Shalane Regan is a native of Massachusetts and currently resides in Connecticut. She is a graduate of the University of Hartford, where she earned a Bachelor of Science Degree in Mechanical Engineering (2007) and Master of Engineering Degree in Mechanical Engineering (2013). Before coming to the Coast Guard Academy, Ms. Regan worked in the aerospace industry as a Project Engineer for Air-Lock, Inc.
Many marine engineering programs feature the opportunity for students to take a controls theory class as part of their curriculum, either as a required course or as an elective. While the benefit of providing a hands-on demonstration for theoretical material is well-known, controls courses often suffer from the lack of affordable, robust hands-on hardware for student use. Instructors in such courses can struggle to find the appropriate balance between the opportunity to maximize hands-on learning and the costs and risks to delicate and expensive equipment that such opportunities afford.

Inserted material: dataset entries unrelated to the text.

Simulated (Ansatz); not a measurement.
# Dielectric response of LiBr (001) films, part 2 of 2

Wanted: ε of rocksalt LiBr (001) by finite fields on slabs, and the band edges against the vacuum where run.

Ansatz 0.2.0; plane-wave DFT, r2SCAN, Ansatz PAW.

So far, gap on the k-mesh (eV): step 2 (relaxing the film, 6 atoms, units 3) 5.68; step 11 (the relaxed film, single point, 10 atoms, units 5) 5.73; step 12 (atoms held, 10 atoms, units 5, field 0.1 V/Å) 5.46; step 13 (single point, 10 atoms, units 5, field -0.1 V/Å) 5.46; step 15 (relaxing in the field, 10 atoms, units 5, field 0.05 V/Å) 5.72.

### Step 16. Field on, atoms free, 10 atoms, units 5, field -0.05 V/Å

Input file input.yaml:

The authors propose an affordable ball-and-beam controls system as a student-built project. The students were presented with the challenge of rolling a ball along a centrally pivoted rail (akin to a see-saw) and controlling the angle of the beam in such manner so as to make the ball roll and then stop and hold position within 5 centimeters of the end without falling off. Successful completion of the challenge was assigned a score worth 20% of the grade in the course.
Students enrolled in the course developed the transfer function for the ball-and-beam system by approximating the ball as a homogeneous sphere of known diameter that rolls without slipping. Small-angle approximations were used for the external input. The control system consisted of an electrical servo motor controlled by a commercially available open-course microcontroller. Students developed their own text-based code or “sketch” to program the microcontroller with a “PD” (proportional-plus-derivative) control algorithm.
The project was successfully piloted in a senior level controls course at the authors’ institution. Benefits to the project include the hands-on application of theoretical material, portability and low cost. The latter was particularly helpful as it provided the students with a level of ownership and control over the project. The total cost of the project is less than the retail cost of a typical new-edition textbook. An end of semester assessment via direct observation techniques showed that 100% of the students attempting the controller design challenge were able to successfully design a working controller. The project is proposed for consideration by programs seeking to liven up an otherwise heavily theoretical course with a hands-on, yet affordable, activity.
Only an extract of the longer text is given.